Being Organised
I recently “tooted” on Mastodon “sometimes it’s a real drag to be the person who always has their shit together”. Although meant humorously, there was an element of truth to the remark. Allow me to explain. I always have a shopping bag in my coat pocket. Our household always has a supply of those things that you often run out of or need occasionally. Such as AA batteries, stamps and envelopes. If Mrs P and I are going out for the day, we’ll check the weather and traffic before we set off. There’s always a spare toner and drum unit for the printer, as well as paper. We’ll book a table at our favourite restaurant in advance of going to the West End show. Why do we do these things? Because we’re organised. I’m not trying to be smug about it, that’s just our default position and how we were raised. Perhaps it’s a generational thing?

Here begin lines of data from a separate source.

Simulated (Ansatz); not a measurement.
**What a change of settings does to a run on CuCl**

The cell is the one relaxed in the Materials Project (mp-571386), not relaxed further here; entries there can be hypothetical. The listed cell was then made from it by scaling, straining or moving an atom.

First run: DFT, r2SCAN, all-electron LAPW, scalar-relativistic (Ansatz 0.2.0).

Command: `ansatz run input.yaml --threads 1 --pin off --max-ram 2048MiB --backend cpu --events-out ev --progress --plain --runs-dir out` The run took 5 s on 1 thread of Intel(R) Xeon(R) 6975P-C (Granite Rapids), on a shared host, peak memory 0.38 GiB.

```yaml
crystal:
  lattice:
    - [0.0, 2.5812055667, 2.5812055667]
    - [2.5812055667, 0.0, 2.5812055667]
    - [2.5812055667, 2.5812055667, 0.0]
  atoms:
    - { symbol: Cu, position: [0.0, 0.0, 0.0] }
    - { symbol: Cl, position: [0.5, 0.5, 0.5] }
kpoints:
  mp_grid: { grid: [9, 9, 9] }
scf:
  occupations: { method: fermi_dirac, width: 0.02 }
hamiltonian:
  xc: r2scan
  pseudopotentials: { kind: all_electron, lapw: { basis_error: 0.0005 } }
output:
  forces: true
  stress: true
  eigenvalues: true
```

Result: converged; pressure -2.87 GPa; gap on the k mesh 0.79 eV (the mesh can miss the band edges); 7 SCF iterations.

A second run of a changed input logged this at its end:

Do organised people attract each other? I’m not sure if that is always the case. However, it is with Mrs P and myself. We are both organised when it comes to admin and finances. We tend not to “put off to tomorrow what can be done today” and we both have a capacity to think ahead and anticipate things that can come up and thus plan for them. It’s seldom rocket science or anything tricky. If we’re collecting the grandchildren from school and looking after them for a few hours, it’s pretty obvious to have food in the freezer and a cupboard full of snacks. Mrs P is always good at remembering birthdays and buying suitable gifts. It isn’t some sort of quasi super power. She just listens to people and makes a note in her diary. I have learned from this and tend to use the calendar and notes features on my phone. Being organised is a lot easier these days with the tools we have.
However, despite the obvious benefits of being prepared, it does come with its own set of problems. Once you are identified by others as “having your shit together” you find that an ad hoc network grows around you. It ranges from those who become at a low level, semi dependent upon your organisational skills, to members of your family that just end up in some pain in ass, symbiotic relationship. This manifests itself in a spectrum of enquiries and requests. At one end you have low level stuff like “can you scan this for me and turn it into a PDF”? At the other extreme there’s “I’ve been accused of a heinous crime. Will you bank roll my legal defence”? This can all become a little frustrating. Don’t get me wrong, I believe that it is important that we all help each other as we journey towards the grave but it can get a little one sided at times.
I used to work with someone who would always ask me the same question every three months or so. The answer could easily be found in the administrative code manual. After a while I said to the person in question “why do you keep asking me this. You should have learned this by now”. They replied “I don’t need to learn it, as I have you”. They meant it sincerely and as a compliment but it really left me aghast because to me it was an appalling personal philosophy. To a degree, I feel this way at times with those who keep asking me “can I borrow your lawn mower”. It would be nice if those who seem dependent, could occasionally manage their own needs. Mrs P thinks I’m being a little harsh and so I usually end up relenting. Hence “sometimes it’s a real drag to be the person who always has their shit together”.